1 – The Lifestyle Startup.
On the California coast where I live, we see lifestyle entrepreneurs like surfers and divers who own small surf or dive shop or teach surfing and diving lessons to pay the bills so they can surf and dive some more.
2 – Small businesses, usually family owned and run.
They work as hard as any Silicon Valley entrepreneur. They hire local employees or family. Most are barely profitable. Small business entrepreneurship is not designed for scale, the owners want to own their own business and “feed the family.” … But in sheer numbers, they are infinitely more representative of “entrepreneurship” than entrepreneurs in other categories—and their enterprises create local jobs.

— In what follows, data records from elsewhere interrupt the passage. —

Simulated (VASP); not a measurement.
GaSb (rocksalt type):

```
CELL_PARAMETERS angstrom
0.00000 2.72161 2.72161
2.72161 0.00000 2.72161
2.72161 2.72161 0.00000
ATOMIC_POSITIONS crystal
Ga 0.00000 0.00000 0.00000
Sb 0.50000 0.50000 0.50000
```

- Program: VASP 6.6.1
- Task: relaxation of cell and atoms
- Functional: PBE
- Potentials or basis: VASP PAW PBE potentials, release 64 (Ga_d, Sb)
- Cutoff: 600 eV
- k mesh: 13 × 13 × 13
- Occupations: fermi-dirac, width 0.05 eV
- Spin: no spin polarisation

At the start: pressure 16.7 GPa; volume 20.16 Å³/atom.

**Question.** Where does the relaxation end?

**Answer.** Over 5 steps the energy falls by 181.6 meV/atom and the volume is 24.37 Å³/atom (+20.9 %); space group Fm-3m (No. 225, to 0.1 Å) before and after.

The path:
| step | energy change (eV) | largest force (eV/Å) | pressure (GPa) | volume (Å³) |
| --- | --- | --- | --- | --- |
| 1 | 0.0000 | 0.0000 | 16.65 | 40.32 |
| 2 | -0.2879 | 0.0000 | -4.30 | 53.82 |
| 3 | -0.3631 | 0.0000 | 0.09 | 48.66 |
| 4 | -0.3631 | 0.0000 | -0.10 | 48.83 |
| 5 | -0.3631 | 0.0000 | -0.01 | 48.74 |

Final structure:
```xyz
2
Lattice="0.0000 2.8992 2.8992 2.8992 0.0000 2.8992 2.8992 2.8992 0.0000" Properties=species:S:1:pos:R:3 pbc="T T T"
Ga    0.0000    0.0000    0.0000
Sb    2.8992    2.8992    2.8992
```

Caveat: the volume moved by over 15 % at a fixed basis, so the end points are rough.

3 – Silicon Valley-type startups — designed to be scalable.
Scalable startups tend to group together in innovation clusters (Silicon Valley, Shanghai, New York, Boston, Israel, etc.). They make up a small percentage of the six types of startups, but because of the outsize returns, attract all the risk capital (and press).
4 – Startups designed to be quickly sold, flipped.
Their goal is not to build a billion dollar business, but to be sold to a larger company for $5-$50M.
5 – Large company startups.
Changes in customer tastes, new technologies, legislation, new competitors, etc., can create pressure for more disruptive innovation—requiring large companies to create entirely new products sold to new customers in new markets (i.e. Google and Android).
6 – Social startups — usually some form of charitable foundation.
… unlike scalable startups, their goal is to make the world a better place, not to take market share or to create to wealth for the founders.
Mr Blank writes that only Israel has managed to build a successful, sustainable version of Silicon Valley. He also has a list of what government organizations can do to support the different types of startups.
Mr Blank doesn’t touch much upon the role of culture. Silicon Valley thrives on large amounts of failure, entrepreneurs get many chances at succeeding but in other cultures, there is huge stigma associated with failure and few entrepreneurs get another chance.
Exporting Silicon Valley’s well oiled system of financing, incubation, and education is not easy but exporting its unique culture is vastly more difficult. This is probably Silicon Valley’s greatest protection from losing its innovation throne to other regions — it’s tolerance of massive amounts of failure.